Chronicles of Riddick, The

July 29th, 2004 Film, Film Reviews, Xpress

Starring: Vin Diesel, Judi Dench, Karl Urban, Colm Feore, Thandie Newton, Keith David.

Writer/Director: David Twohy

David Twohy’s Pitch Black was one of the underground success stories of 2000, and deservedly so. It took a simple yet unshakable science fiction premise — a small, disparate band lost in a universe not their own with horror stalking them at every angle — and executed it perfectly.

It threw in just enough characterisation to stop it being another Alien rip off, and its intentions were just in the right place. Two stars emerged from Pitch Black, the menacing creatures swooping through the dark, and the small part of a convict being transported who escapes during the crash landing and becomes an unlikely hero.

That star was former New York bouncer Mark Vincent, better known as Vin Diesel, and after single-handedly claiming the crown of action hero for the Millennium Generation, he’s finally revisiting the character that made him a star.

We meet Riddick several years after we left him at the end of his escape from the Pitch Black world. Being pursued across a frozen world by an attack ship full of overzealous bounty hunters, Riddick does what he does best. He overpowers the entire crew from outside and takes over the craft to go in search of the man who betrayed his hiding place to bounty hunters, Abu from the original.

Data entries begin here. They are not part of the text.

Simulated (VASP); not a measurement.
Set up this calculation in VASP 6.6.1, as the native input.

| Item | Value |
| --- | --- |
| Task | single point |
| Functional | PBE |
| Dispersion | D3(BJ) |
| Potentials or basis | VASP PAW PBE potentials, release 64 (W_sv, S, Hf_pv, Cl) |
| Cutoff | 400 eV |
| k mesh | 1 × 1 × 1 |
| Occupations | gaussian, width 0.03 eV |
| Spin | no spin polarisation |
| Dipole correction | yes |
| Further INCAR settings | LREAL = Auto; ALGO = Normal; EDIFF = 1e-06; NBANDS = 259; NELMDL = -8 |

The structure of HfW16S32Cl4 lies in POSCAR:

Abu, it seems, knows the truth about Riddick that he doesn’t know himself, and has brought him forcibly out of hiding in order to meet his destiny. A savage race called the Necromongers are sweeping the universe, converting entire planets to their belief system and army or wiping them out, and they’re on their way to Abu’s home planet.

And as the only surviving member of the Furian race, Riddick alone has the power to stop them. Wanting none of it, the glow-eyed hero makes to turn his back on Abu and his people like he did once before when the Necromongers arrive and Riddick has no choice but to fight.

Along the way he’ll battle the awesome forces of the necromonger armies and their planet-sized arsenal of ships, soldiers and guns, run into the unfortunate bounty hunters he’s already taken care of once, and even meet an old friend who couldn’t be less thrilled to see him. The plot even has room to look at the power plays going on within the uppermost ranks of the necromongers.

Everything about Pitch Black was right, but the danger in bigger sequels is that with more of the studio’s money being spent, the studio exerts more interference — and it usually shows.

Universal were either extremely hands off in this case or David Twohy bought them such a polished script they couldn’t argue, but this is one of the best films of 2004 and certainly the best science fiction film.

Every detail, from the settings down to the production design of every costume and every weapon is brilliantly created. Riddick is an ultimately cool character, and while the signature glare, cool quips and he’ll-never-get-out-of-this-one moments are many, they’re never overdone.

Despite the vast majority of the effects being done with computers during postproduction, there are none of the rough, rush job graphics we’ve seen in most movies so far. Every huge craft, explosion and vast alien plant city look as real as if they’d been done in real life.

It’s not essential that you’ve seen Pitch Black, but it helps if you want to understand the characters and their relationship to each other. The story references the events of Pitch Black more than once and you’ll be wondering what you missed.

But Chronicles of Riddick is very much it’s own movie. It’s Vin Diesel at his best — a scaled down, no nonsense hero instead of the wisecracking comic he played in xXx.

It’s also an action film at its best, with everything from spaceship chases to giant killer armadillo/dog creatures, effects that cover whole planets and adventure as big as the universe.

Twohy’s vision is testament to film as the canvas upon which we can imagine and create new worlds in astonishing detail, the reason science fiction was invented.